HDFS Overview

HDFS (Hadoop Distributed File System) is a Hadoop distributed file system that features high fault tolerance, supports high-throughput data access, and aims to minimize costs while handling massive amounts of data (TB or PB scale and above). HDFS is suitable for distributed read and write operations on large-scale data, especially in scenarios where reads are more frequent than writes.

KDP HDFS Component Enhancements:

  • Extended the open-source Kubernetes HDFS project.
  • Integrated Kerberos and Ranger.
  • Supported Persistent Volumes and virtual machine networks.

Architecture

HDFS follows the classic Master-Slave architecture, where each HDFS cluster consists of one NameNode and multiple DataNodes.

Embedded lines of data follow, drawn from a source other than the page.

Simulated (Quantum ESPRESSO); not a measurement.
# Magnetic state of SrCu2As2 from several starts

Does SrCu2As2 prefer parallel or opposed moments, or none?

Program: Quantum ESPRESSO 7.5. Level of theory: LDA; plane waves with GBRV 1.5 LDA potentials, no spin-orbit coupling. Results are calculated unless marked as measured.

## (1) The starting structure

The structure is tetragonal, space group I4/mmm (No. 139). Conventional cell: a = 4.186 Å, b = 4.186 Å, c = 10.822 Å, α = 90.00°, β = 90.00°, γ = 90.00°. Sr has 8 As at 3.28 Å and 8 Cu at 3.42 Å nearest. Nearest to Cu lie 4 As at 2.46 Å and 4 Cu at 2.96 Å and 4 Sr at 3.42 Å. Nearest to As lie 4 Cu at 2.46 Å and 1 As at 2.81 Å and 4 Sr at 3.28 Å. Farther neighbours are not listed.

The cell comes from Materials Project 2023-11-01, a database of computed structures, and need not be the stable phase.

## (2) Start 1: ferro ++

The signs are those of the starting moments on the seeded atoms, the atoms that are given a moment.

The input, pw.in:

The NameNode manages all file metadata and is responsible for interacting with clients. DataNodes manage files stored on their respective nodes. Each file uploaded to HDFS is divided into one or more data blocks, which are distributed across different DataNodes according to the HDFS cluster's data replication strategy, with the location information managed centrally by the NameNode.

Component Dependencies

Installing HDFS requires dependency on Zookeeper. Installing httpfs-gateway requires dependency on HDFS.

Application Installation

Applications can be installed with default configurations.

HDFS Application Configuration

  • Component Dependencies
    • zookeeperQuorum: Zookeeper address.
    • zookeeperParentZnode: The Zookeeper node where the Namenode high availability status is located.
  • Namenode
    • resources: Resource specifications.
    • maxRAMPercentage: The maximum percentage of heap memory.
    • persistence: Persistent volume configuration.
    • HAEnabled: Namenode high availability (default is true).
  • Journalnode
    • quorumSize: Number of Journalnodes.
    • resources: Resource specifications.
    • persistence: Persistent volume configuration.
  • Datanode
    • replicas: Number of Datanode replicas.
    • resources: Resource specifications.
    • maxRAMPercentage: The maximum percentage of heap memory.
    • persistence: Persistent volume configuration.
  • coreSite: Custom content for core-site.xml.
  • hdfsSite: Custom content for hdfs-site.xml.
  • chartVersion: Helm Chart version number.
  • imageTag: Hadoop image version.

After installation, the application instance details can be viewed, including the application access address, for operations such as updates and uninstallations.

Navigateto the NameNode WebUI page.

On the application instance details page under 'More Operations,' navigate to the Grafana HDFS monitoring panel to view monitoring metric information.

httpfs-gateway Application Configuration

  • Component Dependencies
    • hdfsContext: HDFS configuration that httpfs depends on.
  • replicas: Number of replicas.
  • resources: Resource specifications.
  • image: Application image.
  • kerberos: Kerberos switch (follows the Kerberos switch of the big data cluster).